The Vadodara Municipal Corporation has abolished health licences for hotels and restaurants operating in the city. According to a notification issued by the corporation, Sanitary Health License under GPMC Act was a duplication as health and sanitation are already covered under Food & Safety Act 2006. “Central government and state government have in recent times been emphasising on ‘ease of doing business’ and simplification of regulations to reduce difficulties faced by general public. Considering this matter, with immediate effect, Vadodara Municipal Corporation, Ward Offices, Health Department, has cancelled issuance of Health License under Section 376 of GPMC Act, wherever license under Food Safety and Standard Act, 2006 is required and issued,” stated the notification.
Hailing the move, The Hotel and Restaurant Association of Western India (HRAWI) has commended Vadodara’s new municipal commissioner and expressed hope that other cities will follow the precedent. “For the last nine years, we have been petitioning municipalities across the western region for the exclusion of this particular license as it was a repetition and merely added to paper work and red tapism. The association welcomes the decision and appreciates the affirmative and expedited action of H S Patel (municipal commissioner, Vadodara),” said Bharat Malkani, president, HRAWI.
When any central law is applicable, the provisions of that law prevail over local laws and any provisions in local laws up to that extent become inapplicable. The central government has issued notification to this effect under the Food Safety and Standard Act, 2006 and also remarked the same in a circular.
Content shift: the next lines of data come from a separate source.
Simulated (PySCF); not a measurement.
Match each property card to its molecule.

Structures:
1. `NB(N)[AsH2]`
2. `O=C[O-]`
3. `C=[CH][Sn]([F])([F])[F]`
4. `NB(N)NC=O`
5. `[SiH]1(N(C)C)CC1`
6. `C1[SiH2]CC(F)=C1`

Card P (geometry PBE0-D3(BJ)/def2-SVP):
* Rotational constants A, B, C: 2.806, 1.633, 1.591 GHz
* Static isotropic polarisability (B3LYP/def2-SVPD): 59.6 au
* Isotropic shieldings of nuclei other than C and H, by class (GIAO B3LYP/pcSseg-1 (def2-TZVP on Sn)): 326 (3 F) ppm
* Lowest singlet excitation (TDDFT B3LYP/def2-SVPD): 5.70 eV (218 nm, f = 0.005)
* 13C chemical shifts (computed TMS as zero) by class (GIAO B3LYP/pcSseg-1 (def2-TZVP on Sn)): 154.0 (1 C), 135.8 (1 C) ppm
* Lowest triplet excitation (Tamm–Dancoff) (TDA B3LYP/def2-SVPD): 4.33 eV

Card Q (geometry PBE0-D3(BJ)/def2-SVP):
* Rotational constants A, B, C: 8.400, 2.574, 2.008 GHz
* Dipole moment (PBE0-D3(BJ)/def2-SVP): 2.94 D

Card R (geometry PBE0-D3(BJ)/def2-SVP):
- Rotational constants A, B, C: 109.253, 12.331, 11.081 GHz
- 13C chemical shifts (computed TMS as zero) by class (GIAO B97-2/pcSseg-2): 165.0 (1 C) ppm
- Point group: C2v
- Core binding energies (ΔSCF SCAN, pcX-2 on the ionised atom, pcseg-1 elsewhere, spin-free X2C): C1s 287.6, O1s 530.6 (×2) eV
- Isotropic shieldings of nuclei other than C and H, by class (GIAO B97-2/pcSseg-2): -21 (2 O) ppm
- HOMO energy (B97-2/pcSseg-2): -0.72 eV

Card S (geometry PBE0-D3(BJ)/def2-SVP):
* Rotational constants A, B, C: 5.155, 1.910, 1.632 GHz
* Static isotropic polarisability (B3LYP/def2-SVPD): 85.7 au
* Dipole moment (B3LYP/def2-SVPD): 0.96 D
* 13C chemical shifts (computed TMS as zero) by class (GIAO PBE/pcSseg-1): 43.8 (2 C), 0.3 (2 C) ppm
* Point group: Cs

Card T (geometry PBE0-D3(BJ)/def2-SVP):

“The hotel industry is one of the most licensed industries in India and is required to obtain and maintain anywhere around 75 to 135 licenses, depending upon the outlet’s layout. Over the past decade and more, it has been solely our association that has been in liaison with the government to remove redundant and overlapping condition licenses, where such duplications could have been easily done away with long ago,” commented Kamlesh Barot, past president, HRAWI.
HRAWI has also made several presentations at state levels including the single window clearance system, which has in-principle received a nod from the authorities.
“We have also proposed alternatively, five tourism zones to the authorities to pilot the implementation of this new amendment in certain designated areas of Mumbai, where tourism can be promoted without disturbing residents, thus providing international level places of recreation in this metropolis. We have big hopes from this government and are positive that it will make ‘ease of business’ a reality for industries like us,” added Barot.